Home Latest News Imran Khan Vows to Challenge India’s Kashmir Move

Imran Khan Vows to Challenge India’s Kashmir Move

by AFP

Courtesy PID

Pakistan’s prime minister warns situation could spiral out of control without international intervention

Prime Minister Imran Khan vowed on Tuesday to challenge at the U.N. Security Council New Delhi’s decision to strip India-Occupied Kashmir of its special autonomy, a move he warned could provoke conflict in the region.

Khan gave a forceful rebuke of Prime Minister Narenda Modi’s Monday decision to scrap the special status granted to the India-occupied part of Kashmir from India’s constitution in front of a joint-session of Parliament in Islamabad.

“I want to make it clear that we will fight this issue on every forum, [including] at the U.N. Security Council,’ said Khan, who also promised to raise the issue with heads of state and take the matter to the International Criminal Court.

Khan demanded action from the global community as he accused Modi of violating international law in pursuit of an anti-Muslim agenda in India. “If the world does not act today… [if] the developed world does not uphold its own laws, then things will go to a place that we will not be responsible for,” Khan added.

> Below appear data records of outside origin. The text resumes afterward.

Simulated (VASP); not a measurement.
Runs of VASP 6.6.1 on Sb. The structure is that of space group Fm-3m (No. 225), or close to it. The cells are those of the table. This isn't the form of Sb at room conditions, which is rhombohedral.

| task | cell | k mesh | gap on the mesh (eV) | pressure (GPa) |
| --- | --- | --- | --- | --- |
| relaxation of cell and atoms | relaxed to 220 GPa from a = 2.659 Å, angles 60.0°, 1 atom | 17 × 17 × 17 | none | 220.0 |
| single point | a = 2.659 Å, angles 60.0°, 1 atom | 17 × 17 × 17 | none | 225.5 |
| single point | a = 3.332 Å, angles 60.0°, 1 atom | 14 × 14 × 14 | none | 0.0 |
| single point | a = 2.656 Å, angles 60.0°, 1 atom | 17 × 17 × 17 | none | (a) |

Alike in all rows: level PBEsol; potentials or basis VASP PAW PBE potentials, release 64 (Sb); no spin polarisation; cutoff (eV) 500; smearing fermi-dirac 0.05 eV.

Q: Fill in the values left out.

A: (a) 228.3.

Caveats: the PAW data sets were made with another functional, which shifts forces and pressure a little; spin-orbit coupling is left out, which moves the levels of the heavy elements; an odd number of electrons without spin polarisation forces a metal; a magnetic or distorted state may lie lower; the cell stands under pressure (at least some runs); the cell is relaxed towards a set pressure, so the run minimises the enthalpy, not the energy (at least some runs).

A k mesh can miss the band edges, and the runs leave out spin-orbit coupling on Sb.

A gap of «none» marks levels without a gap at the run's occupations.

He went on to warn that “there will be a reaction” from Kashmiris if India tries to “crush them,” likely leading to more violence in the region which in the past has brought the neighboring rivals close to conflict.

Pakistan’s military announced it “firmly stands” by Kashmiris following a meeting of the Army’s top commanders in Rawalpindi to discuss India’s move. “Pakistan Army firmly stands by the Kashmiris in their just struggle to the very end. We are prepared and shall go to any extent to fulfill our obligations in this regard,” General Qamar Javed Bajwa said, in a tweet sent by a military spokesman after the meeting. “Pakistan never recognized the sham Indian efforts to legalize its occupation” of the disputed mountainous region, spokesman Major General Asif Ghafoor said.

On Tuesday, an estimated 500 people demonstrated in Muzaffarabad, the largest city in Pakistan-administered Kashmir. “We want to tell India that Jammu and Kashmir is not the property of anyone. The people of Jammu and Kashmir will not sit quietly until they get their right to self-determination,” said protester Shamsher Khan.

Mass demonstrations were expected to kick off across the country after Friday prayers later this week.

The breathtaking Himalayan region of Kashmir has been disputed by India and Pakistan, who have fought two wars over the region, since independence in 1947. Earlier this year they came close to war yet again, after a militant attack in India-Occupied Kashmir in February was perpetrated by a local separatist but claimed by a group based in Pakistan, igniting tit-for-tat airstrikes.

Armed Kashmiri rebels and many residents have fought for the Muslim-majority region’s independence or to join Pakistan in an insurgency that has left tens of thousands dead.

Ahead of the announcements, tens of thousands of extra Indian troops were deployed in the territory and a security lockdown imposed.